All the Diamonds in the World by Mark Guscin

Title: All the Diamonds in the World
Author: Mark Guscin
Available from: Amazon
I received a request for review from the author of this book, and was provided a free copy to read.
I gave up on this book 30% into it, and it was a struggle to get that far.
I found this book to be a snoozer, nothing thrilling about it, nothing close to The Da Vinci Code. I decided to give up when I was reading the detailed historical background of a character I assume will become far more interesting later in the book (otherwise, why spend so much time on her history?) – and found I really didn’t care about the character enough to keep slogging through the details of her life, and I didn’t care enough about the story to slog through the details of her life to find out why they were important to the story.
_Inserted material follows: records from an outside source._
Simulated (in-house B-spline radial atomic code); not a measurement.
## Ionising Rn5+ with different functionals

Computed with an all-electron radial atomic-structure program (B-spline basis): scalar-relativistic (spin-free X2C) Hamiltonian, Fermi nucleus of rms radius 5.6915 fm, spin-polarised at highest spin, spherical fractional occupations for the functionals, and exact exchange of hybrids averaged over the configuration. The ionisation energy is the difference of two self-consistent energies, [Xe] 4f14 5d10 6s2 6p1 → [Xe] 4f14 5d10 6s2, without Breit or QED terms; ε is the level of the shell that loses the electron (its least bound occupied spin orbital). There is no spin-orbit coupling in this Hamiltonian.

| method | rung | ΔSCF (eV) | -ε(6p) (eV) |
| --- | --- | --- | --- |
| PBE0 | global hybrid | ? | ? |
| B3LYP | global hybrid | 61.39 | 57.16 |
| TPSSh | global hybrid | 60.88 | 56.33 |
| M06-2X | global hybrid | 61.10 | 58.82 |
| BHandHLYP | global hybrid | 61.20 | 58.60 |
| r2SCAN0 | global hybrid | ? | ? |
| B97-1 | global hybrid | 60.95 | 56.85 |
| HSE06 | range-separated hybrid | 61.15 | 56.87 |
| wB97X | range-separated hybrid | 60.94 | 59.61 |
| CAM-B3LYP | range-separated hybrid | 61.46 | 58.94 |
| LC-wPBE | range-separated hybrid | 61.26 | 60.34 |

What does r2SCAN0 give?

The author spends a lot of words on details that fail to move the story forward. Frankly, I found it boring. A third into a book billed as a thriller and page-turner, the “middle-aged historian” is a barely developed character. I know more about a woman he meets and an ancient Byzantium general and emperor than I know about this historian. I know even less about the object he seeks, the mystery surrounding it and the search to find it.
The premise show promise; unfortunately, in my opinion the storytelling doesn’t deliver on the promise. If you’re looking for a thriller and page turner, save yourself the $9.99 – this isn’t it.